The reason behind the deficit was 73.3 percent year-on-year rise in imports to $6.034 billion in October. However, exports of goods also increased by 24 percent to $2.448 billion and remittances rose by 10 percent to $2.518 billion.

The month-on-month increase in the current account gap was driven by a decline in exports and remittances, while uptick in services imports also led to the rise in the current account shortfall. Exports fell by 7.1 percent and remittances dropped 5.7 percent on a month-on-month basis in October.

Analysts said high international commodity prices and strong domestic activity kept the current account deficit elevated.

The country recorded a current account deficit of $5.1 billion in the first four months of the current fiscal year against a $1.313 billion surplus in the same period in FY2021. The increasing imports also puts pressure on the rupee, which had depreciated almost 11 percent against the dollar so far this fiscal year. The rupee devaluation is also fueling imported inflation. The high current account deficit has become a major worry for the government as it is making the country's foreign exchange reserves vulnerable. The forex reserves held by the State Bank of Pakistan fell by 381 million to $16.945 billion as of November 12.

Analysts expect the current account gap to widen to $11-13 billion and the total funding requirement to be $24 billion during the current fiscal year and "a book balancing would be largely depend on the revival of the IMF programme which would unlock other multinational flows, eurobond issuances, debt rollovers and international commercial bank borrowings".
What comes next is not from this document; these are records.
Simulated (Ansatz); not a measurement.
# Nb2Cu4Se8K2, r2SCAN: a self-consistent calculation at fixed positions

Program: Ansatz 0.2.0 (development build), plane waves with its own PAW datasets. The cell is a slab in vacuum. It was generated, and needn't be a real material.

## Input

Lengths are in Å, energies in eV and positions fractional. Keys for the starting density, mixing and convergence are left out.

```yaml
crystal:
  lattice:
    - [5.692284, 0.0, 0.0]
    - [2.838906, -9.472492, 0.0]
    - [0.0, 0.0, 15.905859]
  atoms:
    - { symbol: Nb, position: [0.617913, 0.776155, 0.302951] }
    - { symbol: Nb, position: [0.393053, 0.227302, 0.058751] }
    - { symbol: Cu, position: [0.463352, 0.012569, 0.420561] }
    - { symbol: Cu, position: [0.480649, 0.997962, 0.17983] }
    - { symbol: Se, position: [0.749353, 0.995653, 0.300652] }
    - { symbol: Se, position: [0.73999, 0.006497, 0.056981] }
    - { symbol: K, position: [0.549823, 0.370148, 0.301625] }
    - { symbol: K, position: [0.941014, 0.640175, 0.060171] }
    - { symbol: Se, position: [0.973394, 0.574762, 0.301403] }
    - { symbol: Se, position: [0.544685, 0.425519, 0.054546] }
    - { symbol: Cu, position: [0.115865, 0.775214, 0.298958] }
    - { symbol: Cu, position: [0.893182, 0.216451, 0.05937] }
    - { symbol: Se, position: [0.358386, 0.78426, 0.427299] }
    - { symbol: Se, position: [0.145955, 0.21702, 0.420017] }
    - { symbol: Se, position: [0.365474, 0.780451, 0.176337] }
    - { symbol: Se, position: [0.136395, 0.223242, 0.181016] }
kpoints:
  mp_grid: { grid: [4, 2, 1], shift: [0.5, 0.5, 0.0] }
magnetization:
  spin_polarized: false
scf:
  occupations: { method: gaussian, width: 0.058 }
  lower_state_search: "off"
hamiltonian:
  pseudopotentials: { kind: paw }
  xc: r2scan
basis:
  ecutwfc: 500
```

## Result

The SBP, in its latest monetary policy statement, expects the current account deficit for FY2022 to modestly exceed the previous forecast of 2-3 percent of GDP. The SBP has recently taken some steps to lower aggregate demand, which would help control imports and current account deficit.

The central bank increased the cash reserves requirement maintained during a period of two weeks by scheduled banks from 5 percent to 6 percent and minimum CRR to be maintained each day from 3 percent to 4 percent. It has also taken measures to curb undesirable foreign currency outflow, imposed 100 percent cash margin requirement on import of certain products and stringent regulations on auto financing. In a fresh move, the SBP raised interest rates to 8.75 percent from 7.25 percent amid heightened concerns about inflation as well as the balance of payments.